Is Gateway Lofts Project Worth $34M Price Tag?
The four-floor Gateway Lofts project makes a lot of sense except for one little detail — the $34 million price tag.
Southern Tier Environments for Living, the YWCA of Jamestown and Community Helping Hands have put a lot of thought into the project.
Two of the four floors of the apartment building will be used for housing non-violent offenders going through addiction treatment programs. The third floor will be for YWCA case management clients. It will be secured and the YWCA will provide 24-hour, seven-days-a-week staff to support single parents and children. The fourth floor of the building will be operated by STEL for people in treatment programs with 25 one bedroom and studio apartments secured and staffed by STEL for non-violent offenders with mental health or drug addiction issues. There will be a referral process for third and fourth floor apartments.
The Gateway Lofts project is filling a void both in finding housing where those fighting drug addiction can be close to their treatment support system and for single-parent families who can often struggle to find clean, safe housing for their children.

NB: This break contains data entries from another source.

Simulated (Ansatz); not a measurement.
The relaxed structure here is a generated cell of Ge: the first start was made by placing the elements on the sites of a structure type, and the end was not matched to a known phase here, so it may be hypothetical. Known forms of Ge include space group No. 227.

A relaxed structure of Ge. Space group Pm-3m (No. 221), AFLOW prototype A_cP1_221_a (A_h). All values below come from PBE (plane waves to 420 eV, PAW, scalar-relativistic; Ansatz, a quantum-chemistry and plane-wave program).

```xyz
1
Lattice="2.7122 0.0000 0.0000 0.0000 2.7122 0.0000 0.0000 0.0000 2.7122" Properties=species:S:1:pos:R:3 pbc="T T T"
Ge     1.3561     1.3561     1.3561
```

What a price tag, though. The four-floor Gateway Lofts project is only four million dollars shy of the new luxury hotel that opens soon in Celoron. How does safe, clean housing for people who need help come close to the price tag for a luxury lakefront hotel catering to wealthy tourists? One has to wonder, for that price, if it makes more sense to start fresh in a new building rather than try to retrofit an old manufacturing space. Adaptive reuse is a nice buzzword for these types of projects. Proponents of adaptive reuse often fail to mention that the practice is often paid for by taxpayers through state and federal grants. It would be interesting to see what the price tag for this project is in a new construction project compared to renovating a building constructed in 1897.